This sample shows how inputs influence outputs across typical usage levels.
| Scenario | Requests | Duration (ms) | Memory (MB) | GB-s (est.) | Notes |
|---|---|---|---|---|---|
| API light | 250,000 | 120 | 256 | 7,500 | Small payloads, short handlers |
| API steady | 2,000,000 | 250 | 512 | 250,000 | Common backend workload |
| Batch burst | 10,000,000 | 900 | 1024 | 8,789,063 | ETL bursts, higher memory usage |
- Effective Requests = Requests × Concurrency/Retry Factor
- GB-seconds = (MemoryMB ÷ 1024) × (DurationMs ÷ 1000) × Effective Requests
- Billable Requests = max(0, Effective Requests − Free Requests)
- Billable GB-seconds = max(0, GB-seconds − Free GB-seconds)
- Request Cost = (Billable Requests ÷ 1,000,000) × Price per Million
- Compute Cost = Billable GB-seconds × Price per GB-second
- Extras = (EgressGB × Rate) + (StorageGB-month × Rate) + (LogsGB × Rate)
- Subtotal = Request Cost + Compute Cost + Extras
- Overhead = Subtotal × Overhead%
- Tax = (Subtotal + Overhead) × Tax%
- Grand Total = Subtotal + Overhead + Tax
- Enter monthly requests, average duration, and allocated memory.
- Set request and compute rates to match your pricing sheet.
- Fill free-tier allowances to estimate real billable usage.
- Add optional egress, storage, and logs if they apply.
- Use overhead and tax fields for a more complete budget view.
- Press Calculate to see totals, breakdown, and chart above.
- Download CSV or PDF to share assumptions with stakeholders.
Cost drivers and why they matter
Serverless spend tends to cluster around two levers: execution volume and memory-time. A workload with 2,000,000 monthly requests, 512 MB memory, and 250 ms duration produces roughly 250,000 GB-seconds. Because the model is linear, a 15% traffic lift usually means a 15% bill lift unless you also optimize runtime. Use the cost-per-million figure to benchmark services across teams and prioritize optimization work during capacity planning cycles.
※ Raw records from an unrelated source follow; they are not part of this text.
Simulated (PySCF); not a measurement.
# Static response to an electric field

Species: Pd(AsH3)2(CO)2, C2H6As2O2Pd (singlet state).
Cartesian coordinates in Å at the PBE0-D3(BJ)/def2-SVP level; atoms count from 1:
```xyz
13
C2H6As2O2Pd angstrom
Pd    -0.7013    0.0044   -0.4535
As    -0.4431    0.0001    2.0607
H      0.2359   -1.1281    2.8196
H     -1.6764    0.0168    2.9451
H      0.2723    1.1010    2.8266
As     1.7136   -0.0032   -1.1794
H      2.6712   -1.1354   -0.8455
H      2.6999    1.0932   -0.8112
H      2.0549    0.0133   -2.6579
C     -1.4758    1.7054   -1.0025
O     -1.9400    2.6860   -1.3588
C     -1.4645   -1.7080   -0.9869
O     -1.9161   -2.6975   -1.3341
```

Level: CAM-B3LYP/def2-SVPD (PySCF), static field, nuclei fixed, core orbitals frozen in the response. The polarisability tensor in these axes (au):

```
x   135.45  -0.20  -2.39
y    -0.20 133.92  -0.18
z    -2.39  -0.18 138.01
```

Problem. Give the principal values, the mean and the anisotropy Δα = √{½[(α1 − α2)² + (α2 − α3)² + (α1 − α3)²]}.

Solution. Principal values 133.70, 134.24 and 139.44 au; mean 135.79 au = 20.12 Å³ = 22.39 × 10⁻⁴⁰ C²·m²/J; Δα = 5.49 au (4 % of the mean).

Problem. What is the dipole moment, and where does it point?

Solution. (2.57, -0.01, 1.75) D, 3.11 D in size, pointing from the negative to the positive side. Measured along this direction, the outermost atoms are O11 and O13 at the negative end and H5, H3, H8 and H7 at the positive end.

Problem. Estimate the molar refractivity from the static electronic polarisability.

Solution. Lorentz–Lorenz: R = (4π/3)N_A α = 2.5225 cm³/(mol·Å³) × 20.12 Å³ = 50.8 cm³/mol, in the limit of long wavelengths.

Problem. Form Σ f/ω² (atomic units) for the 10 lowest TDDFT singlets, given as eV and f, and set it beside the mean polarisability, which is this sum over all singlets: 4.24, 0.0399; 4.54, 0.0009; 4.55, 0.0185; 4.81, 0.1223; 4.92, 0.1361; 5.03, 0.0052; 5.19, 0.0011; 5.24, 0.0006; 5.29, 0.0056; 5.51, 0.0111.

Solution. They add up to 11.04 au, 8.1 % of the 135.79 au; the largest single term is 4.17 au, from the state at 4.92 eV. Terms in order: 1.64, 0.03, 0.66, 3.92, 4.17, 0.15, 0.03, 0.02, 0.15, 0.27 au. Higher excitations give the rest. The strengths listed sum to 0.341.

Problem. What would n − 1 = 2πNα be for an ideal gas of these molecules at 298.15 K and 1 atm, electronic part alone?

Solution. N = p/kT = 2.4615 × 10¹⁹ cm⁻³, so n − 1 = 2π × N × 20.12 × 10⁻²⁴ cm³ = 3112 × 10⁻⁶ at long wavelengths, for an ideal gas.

Compute usage as GB-seconds
The calculator converts memory and duration into GB-seconds using (MB/1024)×(ms/1000)×effective requests. Doubling memory from 512 MB to 1024 MB doubles compute usage, even if requests stay fixed. Cutting duration from 250 ms to 200 ms reduces compute by 20%. For teams tracking p95 latency, test a “high-load” duration, like 600 ms, to estimate worst-month exposure.
Request charges and free tiers
Request pricing is commonly quoted per million invocations. At 0.20 per million, 3,000,000 billable requests cost 0.60. A 1,000,000 request allowance can eliminate request charges for small APIs, but compute can still be billable. Likewise, a 400,000 GB-second allowance may cover dev environments, while production quickly exceeds it.
Retries, fan-out, and effective requests
Modern architectures amplify invocations through retries, queues, and map-style fan-out. The concurrency/retry factor models this as a multiplier. A factor of 1.10 represents about 10% extra executions; 1.30 can reflect aggressive parallelism or noisy dependencies. That uplift applies to both request and compute charges. Pair this with error budgets and idempotency to reduce wasted work.
Network, storage, and observability extras
Extras often surprise budgets because they scale with data, not invocations. For example, 500 GB of egress at 0.09 adds 45.00 monthly. Storing 2,000 GB-month at 0.023 adds 46.00. Logging 50 GB at 0.50 adds 25.00. If your system emits 5 KB logs per request, 2,000,000 requests yields about 10 GB logs, before compression and sampling.
Budgeting with overhead and tax
Finance reviews often require all-in numbers, not just provider line items. Overhead can represent tooling subscriptions, on-call coverage, and reliability work. On a 300 subtotal, 8% overhead adds 24.00. Applying 16% tax on subtotal plus overhead adds 51.84, producing a 375.84 total. Re-run the model after each release to compare cost per million executions and keep a stable monthly baseline.
What does GB-seconds represent here?
It is memory-time usage. The calculator converts memory (GB) multiplied by runtime (seconds) for each execution, then sums across effective requests to estimate billable compute.
Why include a concurrency/retry factor?
Retries, fan-out, and duplicate events increase executions beyond raw traffic. The factor scales requests and GB-seconds together, giving a practical estimate when you only know average uplift.
How do I match a specific provider’s pricing?
Replace request, GB-second, egress, storage, and logs rates with your published prices, and set free-tier allowances to the correct monthly values.
Should I use average duration or p95 duration?
Use average for expected spend and p95 for risk planning. Running both shows the sensitivity of compute cost to latency spikes during peak load.
What costs are not covered?
This model targets common serverless lines. Managed databases, API gateways, queues, build pipelines, and third-party monitoring may add separate charges you should budget outside this estimate.
How accurate is the estimate?
Accuracy depends on input quality. With measured requests, memory, and duration, it can be close for compute and request lines. Validate monthly by exporting the report and comparing to invoices.